Team Basil resisted the temptation of an Indian meal and sat ourselves down at the Rough Guide recommended Am Hundewinkel. The owner, who waited on us, spoke excellent English and explained that their food was not German, but Austrian! Close enough We both had a starter and main course which were absolutely enormous and by the end we were both full to bursting point. The food was excellent and we can thoroughly recommend it.
It also gave us an insight into recommendations in guidebooks. This restaurant was recommended in our Rough Guide to Germany which we bought about 15 months ago. The owner of the restaurant explained that they had only been running the restaurant for less than a year and before that it had been closed for two years! Fortunately for us the new iteration is still great.
Our journey to Dresden was only 14 miles and passed without incident. We parked up on one of the several Stellplatz set up by Dresden for motorhomers (51.044350, 13.744126). Our Stellplatz is €14 for 24 hours, with electricity extra. There are also full facilities for emptying and filling but they costs extra too. It is only about 500 metres from the old town, so ideally situated. It is, of course, full of motorhomes bringing money into the Dresden economy, so it’s win win.

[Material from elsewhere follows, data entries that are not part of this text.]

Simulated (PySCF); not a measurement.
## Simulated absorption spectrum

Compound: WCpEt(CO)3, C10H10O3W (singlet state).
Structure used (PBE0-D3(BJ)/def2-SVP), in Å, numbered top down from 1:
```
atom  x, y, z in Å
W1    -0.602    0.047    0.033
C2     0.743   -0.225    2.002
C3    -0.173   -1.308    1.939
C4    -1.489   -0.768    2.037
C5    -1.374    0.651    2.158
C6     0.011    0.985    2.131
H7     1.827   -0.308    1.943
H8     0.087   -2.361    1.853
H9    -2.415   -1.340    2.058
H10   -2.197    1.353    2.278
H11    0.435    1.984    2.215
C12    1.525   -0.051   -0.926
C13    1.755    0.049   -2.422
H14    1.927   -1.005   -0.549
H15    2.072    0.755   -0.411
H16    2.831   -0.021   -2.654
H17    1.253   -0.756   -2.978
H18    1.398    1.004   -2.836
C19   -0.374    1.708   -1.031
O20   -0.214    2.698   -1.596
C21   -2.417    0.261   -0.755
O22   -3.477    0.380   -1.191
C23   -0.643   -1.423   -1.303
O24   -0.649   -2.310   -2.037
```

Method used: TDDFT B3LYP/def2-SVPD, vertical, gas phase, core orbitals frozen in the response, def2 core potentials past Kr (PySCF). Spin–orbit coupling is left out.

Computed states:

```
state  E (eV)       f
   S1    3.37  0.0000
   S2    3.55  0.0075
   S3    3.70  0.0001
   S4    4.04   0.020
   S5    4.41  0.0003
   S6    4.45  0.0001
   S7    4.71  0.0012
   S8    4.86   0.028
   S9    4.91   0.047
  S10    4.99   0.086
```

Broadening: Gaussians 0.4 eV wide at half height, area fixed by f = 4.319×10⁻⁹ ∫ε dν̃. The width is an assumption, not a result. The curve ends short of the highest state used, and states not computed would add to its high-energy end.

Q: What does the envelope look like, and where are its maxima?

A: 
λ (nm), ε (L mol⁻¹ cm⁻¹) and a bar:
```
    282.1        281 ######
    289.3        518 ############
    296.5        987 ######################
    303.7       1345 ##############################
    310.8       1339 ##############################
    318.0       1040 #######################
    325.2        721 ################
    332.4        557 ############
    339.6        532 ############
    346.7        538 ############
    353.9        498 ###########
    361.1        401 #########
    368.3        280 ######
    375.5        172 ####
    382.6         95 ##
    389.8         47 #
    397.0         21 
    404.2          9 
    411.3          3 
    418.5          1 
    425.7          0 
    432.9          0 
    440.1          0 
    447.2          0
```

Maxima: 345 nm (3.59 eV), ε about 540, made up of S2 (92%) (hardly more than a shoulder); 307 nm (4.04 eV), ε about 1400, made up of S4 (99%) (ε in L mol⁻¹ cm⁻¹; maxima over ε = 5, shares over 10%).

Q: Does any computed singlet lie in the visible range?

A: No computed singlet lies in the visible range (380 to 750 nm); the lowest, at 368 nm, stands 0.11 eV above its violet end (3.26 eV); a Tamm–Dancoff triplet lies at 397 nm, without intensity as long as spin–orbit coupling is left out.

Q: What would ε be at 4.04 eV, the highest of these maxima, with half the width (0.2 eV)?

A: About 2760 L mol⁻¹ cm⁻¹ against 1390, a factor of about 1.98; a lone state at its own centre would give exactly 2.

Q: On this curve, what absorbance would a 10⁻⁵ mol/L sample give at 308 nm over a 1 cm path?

Dresden was historically one of the most culturally rich of German cities, with Electors of Saxony, in particular Augustus the Strong, who was also King of Poland, building some of the most magnificent Baroque buildings in Europe. As most people will know nearly all of this was destroyed in bombing raids by the British and Americans in early 1945 and the firestorm that followed. In addition between 20,000 and 30,000 people were killed.
After the war the East German authorities did little to restore the city and in fact cleared areas of architectural importance to make way for their modern city plans. The icon of Dresden, the Church of Our Lady was just left as a heap of rubble for 40 years, for all to see either as, depending who’s telling the story, an implied criticism of the capitalist West who had carried out the bombing, or as a warning against war.
Following German re-unification most of the major buildings have been magnificently restored, using as much as possible of the original materials. The streets in the old town have been reconstructed in line with the old street plan with the houses and shops being built using modern techniques but with replica baroque facades.
We chose to see the city with a walking tour. This time it was not free, but the €12 charge was much the same as we would give as a tip at the end of a free tour. Our tour guide was University College London Graduate, who grew up in Dresden, spoke excellent English and was an entertaining and knowledgeable group leader.
As we walked amongst the old buildings: the Cathedral, Church of our Lady, Opera House, Palace, pleasure gardens and others, we were given an introduction to Dresden’s history in particular regarding Augustus the Strong; details of the controversial bombing in a balanced way; and information about the reconstruction.
We had a thoroughly enjoyable day and the restored monumental buildings are magnificent. It is not possible for a layman to tell that they have been rebuilt. In some ways Dresden is strangely less attractive, in my eyes than the smaller German towns we have been looking round. The big squares, broad boulevards and enormous monumental buildings give the city a less intimate feel.
For those who visit Dresden for more than a day, and without dogs, there are also some world class museums and art galleries in the city and I could easily see Dresden fully occupying a long weekend.
We retreated back to Basil in the late afternoon and have not yet decided whether we will push on to Prague tomorrow or instead have a day or two relaxing on a campsite before we tackle Prague.